You can cut out any portions of a Christmas cactus (various Schlumbergera hybrids go by the common names Christmas-, Thanksgiving- and Easter cactus) if they become too old and woody to be attractive, or have been damaged. What you clip now won't be there to contribute to the bloom but your pruning won't affect all the tips you leave in place, which are in bud or priming themselves to develop flower buds.

Rarely need to up-pot this plant that likes a crowd

Don't think you should clip out stems to keep the pot from becoming crowded, however. Schlumbergera isn't a soil dweller, in nature. It makes its home high in the crotches of trees in South American jungles, where it grows to huge size in tiny pockets of organic debris.

They live there on water when it comes -- that's frequently during the rainy season when the plants take advantage to grow with gusto and bloom -- and they rest there doing without during the dry season. They are also very efficient users of nutrients, getting by on the decay of fallen leaves plus chance deposits made by birds and other canopy dwelling animals.

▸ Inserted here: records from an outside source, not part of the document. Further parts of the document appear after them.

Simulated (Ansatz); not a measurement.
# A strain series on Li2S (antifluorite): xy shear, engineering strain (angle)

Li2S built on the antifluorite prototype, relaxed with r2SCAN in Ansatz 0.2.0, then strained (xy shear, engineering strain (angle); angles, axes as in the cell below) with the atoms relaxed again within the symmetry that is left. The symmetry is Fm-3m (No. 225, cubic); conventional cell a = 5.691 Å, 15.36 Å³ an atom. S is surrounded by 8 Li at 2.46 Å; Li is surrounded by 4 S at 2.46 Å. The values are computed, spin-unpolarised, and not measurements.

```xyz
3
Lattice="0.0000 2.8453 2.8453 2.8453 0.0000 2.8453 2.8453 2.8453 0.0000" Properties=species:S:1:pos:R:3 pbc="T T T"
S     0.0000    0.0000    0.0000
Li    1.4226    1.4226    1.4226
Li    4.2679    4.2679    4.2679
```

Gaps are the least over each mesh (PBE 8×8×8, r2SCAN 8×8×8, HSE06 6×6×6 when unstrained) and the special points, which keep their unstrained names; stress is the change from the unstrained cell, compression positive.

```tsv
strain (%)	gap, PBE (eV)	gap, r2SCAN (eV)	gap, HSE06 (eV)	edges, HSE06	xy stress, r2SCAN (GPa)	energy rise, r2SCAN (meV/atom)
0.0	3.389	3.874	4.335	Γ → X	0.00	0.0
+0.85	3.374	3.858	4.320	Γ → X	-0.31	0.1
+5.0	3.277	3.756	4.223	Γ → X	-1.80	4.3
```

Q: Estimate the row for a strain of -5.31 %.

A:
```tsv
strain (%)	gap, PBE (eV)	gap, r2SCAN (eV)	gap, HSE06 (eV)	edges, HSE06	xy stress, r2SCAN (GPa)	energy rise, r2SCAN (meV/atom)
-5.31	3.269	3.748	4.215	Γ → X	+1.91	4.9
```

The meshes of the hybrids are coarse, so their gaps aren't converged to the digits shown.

As long as you can keep your from overbalancing its pot, and if you can water it frequently enough during its active growth phase to keep that small root mass from going completely dry, there's no need to make room in the pot or to up-pot.

Encourage more people to leave these plants out in the cold

We hope your example will help a few more people steel themselves to leave a Christmas cactus outdoors just a bit longer in fall. So long as they bring it in overnight to a dark room if there's danger of frost, they can put it right back out again the next day and it will be fine. What makes that effort worthwhile is that the combination of lengthening nights, falling temperatures and unbeatable solar power of full daylight is what triggers and fuels a Christmas cactus to bloom as fully as yours.

 Cut out some woody trunks if you will but this Christmas cactus (Schlumbergera) isn't suffering from being crowded. Its species even likes it that way.